When Jackson took over the Knicks it was hoped that for $12 million a year he could keep James Dolan at arm’s length from basketball decisions — he has done that — and that he would finally provide a direction and for the Knicks. The latter part has not happened. He hired Derek Fisher as coach, who realized the Knicks were not ready to run the triangle so he tried to run a hybrid offense, but that never clicked. Fisher also never clicked with the players, and got into a spat with Matt Barnes that was very public. Fisher was let go and Jeff Hornacek was brought in to run his more modern, up-tempo offense, but then he was given Derrick Rose and Joakim Noah to go with the aging Anthony, with little else but Porzingis around them, and that didn’t work. Now the Knicks are back to the triangle, and players are not happy.
Jackson is unquestionably one of the great coaches the game has ever seen, a man with a great basketball mind, but the skills of coaching and the skills of running basketball operations are different things.
You can say it’s time for the Knicks to move on from Jackson but If not Jackson, then who?
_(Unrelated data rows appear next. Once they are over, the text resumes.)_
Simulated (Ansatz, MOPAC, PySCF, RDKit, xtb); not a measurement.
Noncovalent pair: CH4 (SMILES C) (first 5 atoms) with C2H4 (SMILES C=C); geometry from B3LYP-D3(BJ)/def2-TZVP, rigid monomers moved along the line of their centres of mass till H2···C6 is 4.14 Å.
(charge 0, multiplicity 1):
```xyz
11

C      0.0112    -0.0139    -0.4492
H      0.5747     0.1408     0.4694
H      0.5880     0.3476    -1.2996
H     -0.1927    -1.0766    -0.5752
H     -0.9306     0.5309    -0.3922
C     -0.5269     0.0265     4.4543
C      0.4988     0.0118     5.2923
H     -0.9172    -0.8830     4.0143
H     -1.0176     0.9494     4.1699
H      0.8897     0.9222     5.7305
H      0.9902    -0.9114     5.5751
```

Go ahead and joke that “anybody is better” but we have seen Dolan’s hires before and know that’s not true. Isiah Thomas is still out there. Much like Dan Gilbert in Cleveland, you don’t want to just fire your GM at this point of the year unless you have the next guy lined up. Does anyone believe Dolan has thought that far ahead? There are plenty of quality candidates, including the released David Griffin from Cleveland, but how fast can the Knicks get a man with a plan in place.
Still, this is a good thing for the franchise. The timing of it is just very Knicks.